From The Militant, Vol. X No. 2, 12 January 1946, p. 7.
Transcribed & marked up by Einde O’ Callaghan for the Encyclopaedia of Trotskyism On-Line (ETOL).

Attempting to project a program to allay the deepening and spreading class struggle between American labor and Big Business, President Truman on January 3 addressed the country by radio on “The State of the Union.”

The “state of the union,” Truman confessed, is not a happy one. “First among the obstacles” to the universal security and prosperity which the war government promised for peace, said Truman, “have been labor-management disputes?’

Thus, Truman dealt primarily with the decisive problem vexing American political life since V-J Day – the tremendous conflict between American labor and capital.

Truman’s “Solution”

Truman proposed to alleviate this conflict by passage of a single piece of legislation, the “fact-finding” bill initiated by him on December 3 when he made his strike-breaking “request” for the GM workers to end their strike. In his speech, he again called for a federal law to establish semi-compulsory aribitration government “fact-finding boards” and to prohibit the right to strike for a “30-day ‘cooling-off’ period.”

This proposition was met with bitter hostility and denunciation by virtually all sections of organized labor when it was first propounded. But once more it is advanced by Truman as his “solution” to the irrepressible class warfare provoked by the union-busting, wage-slashing offensive of America’s war-profits bloated corporations.

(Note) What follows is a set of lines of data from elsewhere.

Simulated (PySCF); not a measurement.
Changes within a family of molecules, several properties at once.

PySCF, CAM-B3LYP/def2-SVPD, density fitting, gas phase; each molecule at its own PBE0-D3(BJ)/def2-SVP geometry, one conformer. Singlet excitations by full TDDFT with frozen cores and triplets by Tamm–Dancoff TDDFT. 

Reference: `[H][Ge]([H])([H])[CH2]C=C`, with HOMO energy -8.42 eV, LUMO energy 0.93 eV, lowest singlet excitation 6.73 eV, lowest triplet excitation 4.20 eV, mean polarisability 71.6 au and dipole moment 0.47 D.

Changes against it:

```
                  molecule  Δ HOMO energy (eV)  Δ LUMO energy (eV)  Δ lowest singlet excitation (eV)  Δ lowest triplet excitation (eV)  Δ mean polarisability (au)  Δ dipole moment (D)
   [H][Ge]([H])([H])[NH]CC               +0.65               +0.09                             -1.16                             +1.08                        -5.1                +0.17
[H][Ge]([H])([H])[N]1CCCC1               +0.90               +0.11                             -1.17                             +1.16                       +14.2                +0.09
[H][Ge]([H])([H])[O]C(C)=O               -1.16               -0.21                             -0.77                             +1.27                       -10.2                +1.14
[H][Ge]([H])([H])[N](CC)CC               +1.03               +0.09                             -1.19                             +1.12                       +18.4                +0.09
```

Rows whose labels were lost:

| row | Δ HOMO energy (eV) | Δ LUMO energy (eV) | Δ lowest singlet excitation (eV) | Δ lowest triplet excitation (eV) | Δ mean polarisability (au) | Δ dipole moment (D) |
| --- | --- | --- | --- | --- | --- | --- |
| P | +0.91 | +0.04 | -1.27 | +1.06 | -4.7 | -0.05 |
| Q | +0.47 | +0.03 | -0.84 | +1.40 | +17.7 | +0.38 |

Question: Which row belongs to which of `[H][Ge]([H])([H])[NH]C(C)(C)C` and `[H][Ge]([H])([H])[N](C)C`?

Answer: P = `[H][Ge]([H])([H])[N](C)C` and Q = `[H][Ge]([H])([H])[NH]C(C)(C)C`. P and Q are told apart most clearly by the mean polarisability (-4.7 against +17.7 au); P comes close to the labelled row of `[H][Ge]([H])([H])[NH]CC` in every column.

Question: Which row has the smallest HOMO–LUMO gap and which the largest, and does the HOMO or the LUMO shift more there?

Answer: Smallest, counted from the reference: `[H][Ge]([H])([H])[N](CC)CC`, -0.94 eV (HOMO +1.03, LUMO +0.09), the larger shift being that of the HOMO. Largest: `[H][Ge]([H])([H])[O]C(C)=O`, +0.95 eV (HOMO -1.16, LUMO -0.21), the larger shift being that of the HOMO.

Truman, of course, claimed his program to restrict the right to strike “contains nothing harmful to labor.” For, he argued, “there is no reason why a strike cannot be postponed for thirty days” so that the government can “step in to obtain all the facts and report its findings to the country.”

Danger to Labor

In general, any law to restrict the right to strike would be an opening wedge for more drastic anti-labor legislation and in its very essence can be only dangerous to labor.

Under the particular circumstances now prevailing, Truman’s measure would have a specifically pernicious effect upon labor’s struggle. The present strikes are being called after months of delay and stalling, as a last desperate resort of the workers to win their just demands. The proposal to enforce a further 30-day delay would serve only to interpose another obstacle to strike action at the most timely and strategic moment.

If, in addition to this, the workers cannot strike before they submit their demands to a hand-picked government “fact- finding” board, we have nothing less than the establishment, even though in limited form, of compulsory arbitration. Moreover, the American workers have had a sufficient and bitter experience with these red-tape government boards.

But along with his attempt to show what a “good thing” his “fact-finding” plan is for labor, Truman also claims, with far more truth, that “on the other hand there is nothing harmful to management in this proposal.”

He explains carefully that “no detailed information obtained from the books of any company is to be revealed.” This is simply assurance to the corporations that the administration proposes to suppress any facts whose publication might be injurious to the interests of the profiteers.

Talking into Vacuum

But even with this proposition, so favorable to the corporate interests, Truman has found himself talking into a vacuum.

For the reality of the situation is that America’s power- drunk ruling class, the clique of Wall Street monopolists, is determined on nothing less than unconditional surrender of the labor movement.

This was made patent by the arrogant action of General Motors in walking out of Truman’s fact-finding hearings in the GM strike – an action which evoked only the feeble complaint from Truman that “you have seen how the General Motors Corporation has refused to cooperate with this fact-finding board.”

Moreover, Congress, which so completely reflects the interests and desires of Big Business, has pigeon-holed Truman’s “fact-finding” proposal, a matter of considerable distress to the President. Congress is preparing far more savage anti-labor laws.

For its part, organized labor, 15,000,000 strong, is no longer amenable to the type of government intervention it experienced during the war under the War Labor Board. Whatever the inclinations of the labor leaders may be, the union ranks are determined to fight for their rights tooth and nail with their most effective economic weapon – strike action.

Truman’s Choices

In this situation of a remorseless Big Business union-busting offensive and a defiant, militant resistance by labor, Truman’s attempt to dampen the conflict with a proposal inacceptable to both class contenders, is a futile one.

Nevertheless, he is impelled to this futile course, at this moment, by considerations of political expediency. Fundamentally he represents the interests of Big Business. But he is fearful of any decisive move against labor which will irremediably sever labor’s powerful political support from the Democratic administration.

Truman’s attempt to reconcile the bitter class opponents without sacrificing the basic Interests of Big Business or granting genuine gains to labor is utterly utopian. He will soon have to make the choice: either to crack down with full ferocity and all the power of government compulsion upon the striking workers, as Wall Street demands, or yield, substantial concessions to the mighty insurgent labor movement.